The FRAGSUS Field Season 2015
The 2015 field season was an extremely busy and productive time for the FRAGSUS project. In total the team spent 12 weeks excavating at four sites on Gozo and Malta. During the Easter season the team excavated at two Neolithic temple sites- Santa Verna and Ggantija- as well as a Bronze Age site on In Nufarra, all on the island of Gozo. Throughout the summer the excavation focused on the Neolithic temple at Kordin III, on Malta. These excavations produced a vast amount of material, which is currently under analysis- although the preliminary results suggest that the information gleaned from these sites will substantially add to our understanding of the culture and economy of the temple period and the subsequent periods. The project has been the subject of several media features and engaged with a record number of visitors this year, disseminating our work to the wider public.
As always, the visiting FRAGSUS members have received generous support and assistance from our colleagues at the University of Malta, Heritage Malta, the Superintendence of Cultural Heritage and the Ministry for Gozo, to whom we extend our sincerest thanks. The excavations have also included a large number of students and volunteers, who have provided invaluable assistance. Preliminary reports are in write-up but the follow article provides a brief synopsis of the excavations.

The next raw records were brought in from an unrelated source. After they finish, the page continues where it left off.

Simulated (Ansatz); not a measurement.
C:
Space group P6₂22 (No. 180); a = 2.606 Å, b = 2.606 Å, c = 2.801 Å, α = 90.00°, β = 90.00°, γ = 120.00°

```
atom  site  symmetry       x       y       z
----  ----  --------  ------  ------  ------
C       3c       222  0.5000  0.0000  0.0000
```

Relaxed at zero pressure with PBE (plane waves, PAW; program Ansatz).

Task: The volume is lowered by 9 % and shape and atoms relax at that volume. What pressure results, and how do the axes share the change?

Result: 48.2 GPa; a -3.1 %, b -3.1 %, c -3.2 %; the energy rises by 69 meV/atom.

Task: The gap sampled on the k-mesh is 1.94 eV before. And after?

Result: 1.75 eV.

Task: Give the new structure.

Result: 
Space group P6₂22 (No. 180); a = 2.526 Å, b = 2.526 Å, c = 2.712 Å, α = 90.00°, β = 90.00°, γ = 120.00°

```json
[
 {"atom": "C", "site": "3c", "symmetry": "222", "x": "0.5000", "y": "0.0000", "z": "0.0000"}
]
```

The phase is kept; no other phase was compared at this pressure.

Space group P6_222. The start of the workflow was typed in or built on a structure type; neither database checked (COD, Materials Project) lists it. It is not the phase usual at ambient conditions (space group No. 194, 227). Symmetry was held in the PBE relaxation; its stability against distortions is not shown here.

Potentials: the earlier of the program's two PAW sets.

Nestled amongst small horticultural plots tended by local residents, the temple site of Santa Verna is often overlooked by tourists in favour of the more imposing temples at Ggantija. Situated just 590m from Ggantija on the Xaghra plateau, Santa Verna has commanding views of the surrounding countryside, as well as the neighbouring islands of Malta and Sicily. On the surface little remains of the temple save for three prominent façade stones, fronted by a section of ‘bench’- horizontally laid stones similar to those found at the entrances to Hagar Qim and Mnajdra on Malta.
Excavations at the site carried out in 1911 by the British School at Rome, under Asby and Bradley (Ashby et al. 1913), revealed many in situ stones and torba floors but failed to resolve the overall layout of the temple. A subsequent excavation conducted by David Trump in 1961 opened up three test pits, uncovering a succession of torba floors and also undisturbed palaeosols. Santa Verna also formed part of the later Gozo Survey (1987-1995), a fieldwalking exercise designed to assess prehistoric settlement activity on the island (Malone et al. 2009; Boyle 2014). Based on the results of this survey, the FRAGSUS team conducted a geophysical survey and high-resolution fieldwalking at Santa Verna during the 2014 field season. A number of geological anomalies and high concentrations of pottery were discovered in the vicinity of the temple, highlighting the potential for further in-depth investigation through excavation.
Over the Easter period 2015, the FRAGSUS team began excavating at Santa Verna (figure 1). The field excavation was led by the Principal Investigator, Prof. Caroline Malone (Queen’s University Belfast), with additional supervision provided by Rowan McLaughlin, Stephen Armstrong, Jeremy Bennett, Catriona Brogan, Eóin Parkinson (all Queen’s University Belfast) and Laura James (University of Cambridge). A large number of student volunteers from both the University of Malta and the University of Cambridge also assisted in the dig. The main aim of the excavation was to obtain environmental and dating material from the site, in order to build a better understanding of the temple and its contemporary environment. The excavations reopened trenches dug by Ashby and Bradley in 1911 and Trump in 1961 and a number of additional trenches were excavated to examine some of the geological anomalies and concentrations of ceramic material identified in the 2014 field season. These additional trenches also helped to resolve the overall structure of the temple. Throughout the excavation a large amount of ceramics, animal bone and environmental samples were collected.
While analysis is still ongoing, the preliminary results have substantially increased our understanding of the site. The evidence shows pre-temple settlement activity on the site dating to the Ghar Dalam and Skorba periods (c.5, 000-4,100 BC). It would appear that this initial settlement was superseded by the temple structure. The excavation revealed that Santa Verna was a five apse temple, built on a similar alignment to that of the nearby Ggantija. The successive layers of torba floors demonstrate that the temple was altered and augmented several times over the course of its life. One of the most surprising discoveries of the excavation was a section of unique polygonal tiles made from globigerina limestone. These were found placed against the interior of one of the apse walls. Their purpose remains unclear, as they had no structural function and they were cover by the floor foundations.
As well as uncovering the main structure of the temple the team also recovered a substantial amount of material, including a vast amount of pottery and animal bone that are still in the process of being analysed. The team also uncovered four rare snail figurines, similar to those found at Ggantija. Throughout the excavation soils were sieved and systematically sampled. Dr Evan Hill (Queen’s University Belfast) wet-sieved the soil samples for plant and charcoal remains and subsamples were analysed for pollen, invertebrates and other environmental indicators. In addition a number of soil micromorphs were also taken for further analysis.
As part of the innovative approach adopted by the project, both pre and post excavation 3D terrestrial laser scans were taken of the site by John Meneely (Queen’s University Belfast), using a FARO Focus 3D scanner (figure 2). This produced an accurate and highly detailed 3D rendering of the site, and allows for a unique approach in the analysis and presentation of the site.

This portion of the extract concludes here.